Starmer faces questions over his lack of action during Horizon scandal
Labour leader did not raise the issue of wrongful convictions as director of public prosecutions
‘The fact is this was a private prosecution and Sir Keir was public prosecutor’
SIR KEIR STARMER is facing questions over why he failed to intervene in the prosecution of innocent sub postmasters when he was the director of public prosecutions (DPP).
The Labour leader was insistent yesterday that the powers of prosecution given to the Post Office needed to be removed.
“I used to run the Crown Prosecution Service, we’ve prosecuted for other departments, we can do it here – that should be done straight away,” said Sir Keir.
“And these convictions, the remaining convictions need to be looked at en masse.”
But his critics have questioned why he did not raise the issue when the scandal was first breaking and when he, crucially, was head of the Crown Prosecution Service (CPS).
Nigel Farage, the former leader of Ukip who is said to be pondering a return to front-line politics, was vexed enough to share his frustration to his 1.8 million followers on X, formerly known as Twitter.
He wrote on the social media site: “Why did Keir Starmer not intervene in the Horizon scandal when he was director of public prosecutions?
“The story first broke in 2009, yet the prosecutions continued until 2015. Given the mounting concern at the time and over 700 cases, he has serious questions to answer.”
The post was followed with some clarification a few hours later. “The DPP has the right to intervene in any prosecution. Where was Starmer?” asked Mr Farage.
Sir Keir will be wary of being dragged into a scandal that is clearly not of his making. But he was DPP for five years from 2008 to 2013 before embarking on a political career that has taken him to the threshold of Downing Street.
The question for Sir Keir is, did he have an opportunity to intervene and kick the Post Office prosecutions into touch?
The rules on private prosecutions state that “there will be instances where it is appropriate for the CPS to exercise” the DPP’S powers “either to continue the prosecution or to discontinue or stop it”.
The power comes from a crucial piece of legislation under Section 6 of the Prosecution of Offences Act 1985. But before the CPS can take over a private prosecution – and potentially shut it down – it must first know about the legal case.

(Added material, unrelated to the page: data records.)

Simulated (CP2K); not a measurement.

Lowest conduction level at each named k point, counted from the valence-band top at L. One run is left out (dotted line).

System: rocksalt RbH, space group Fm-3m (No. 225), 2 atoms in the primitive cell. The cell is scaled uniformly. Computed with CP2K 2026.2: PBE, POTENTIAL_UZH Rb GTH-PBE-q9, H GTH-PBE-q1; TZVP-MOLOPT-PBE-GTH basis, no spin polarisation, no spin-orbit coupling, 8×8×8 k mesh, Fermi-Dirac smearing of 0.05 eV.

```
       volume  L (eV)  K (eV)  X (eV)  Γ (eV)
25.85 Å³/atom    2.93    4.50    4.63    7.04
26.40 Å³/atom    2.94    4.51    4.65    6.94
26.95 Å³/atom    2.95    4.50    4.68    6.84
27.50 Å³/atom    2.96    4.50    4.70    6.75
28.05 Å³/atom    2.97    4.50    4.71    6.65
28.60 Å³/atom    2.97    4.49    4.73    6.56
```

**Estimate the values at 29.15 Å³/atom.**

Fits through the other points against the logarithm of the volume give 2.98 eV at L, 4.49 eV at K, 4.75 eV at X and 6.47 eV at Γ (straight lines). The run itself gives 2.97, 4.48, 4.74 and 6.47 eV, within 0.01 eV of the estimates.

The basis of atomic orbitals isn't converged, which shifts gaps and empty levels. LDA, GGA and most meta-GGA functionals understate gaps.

There is no formal mechanism by which CPS is told about private prosecutions so the organisation wouldn’t necessarily have known about those carried about by the Post Office.
However the CPS did carry out the prosecution itself in a number of cases against sub postmasters. “It is a relative drop in the ocean compared to the 700 or 800 the Post Office are involved in,” a CPS spokesman said last night. It is unclear how many of those will have been under Sir Keir’s watch as DPP, although by 2009 – when Sir Keir was a year into the job – the first trappings of a scandal emerged in an investigation carried out by Computer Weekly, which highlighted seven potential miscarriages of justice.
One of the first was a case brought against David Hughes, a sub-postmaster who pleaded guilty to making a false instrument at Workington magistrates’ court in about 2007 and sentenced to a 12-month community order and 100 hours of unpaid work.
Except, like hundreds of others, he was wrongly convicted, the fault of a faulty IT system called Horizon that the Post Office had for years insisted was foolproof.
‘The bosses are still free, they have their families, while I was in prison’
‘They didn’t realise they were playing with my life, a mum’s life, a wife’s life’
The accounts had shown a “discrepancy” of a few thousand pounds caused by Fujitsu’s system. In 2021, a full 15 years later, Mr Hughes was finally acquitted of all offences, his reputation restored and cleared of all wrongdoing.
The CPS offered no evidence when the case returned, this time at Southwark Crown Court.
In other words, a year into Sir Keir’s reign as DPP, the CPS had secured at least one conviction and the burgeoning scandal was already starting to surface.
In 2012, the CPS, according to evidence submitted to the public inquiry by Della Robinson, a sub postmistress wrongly convicted, “told me that if I pleaded guilty to false accounting, they would not pursue me for the money and would drop the theft charge. I then chose to do this”. Ms Robinson pleaded guilty to false accounting and was subsequently sentenced to 180 hours’ community service in January 2013.
The conviction was quashed in April 2021.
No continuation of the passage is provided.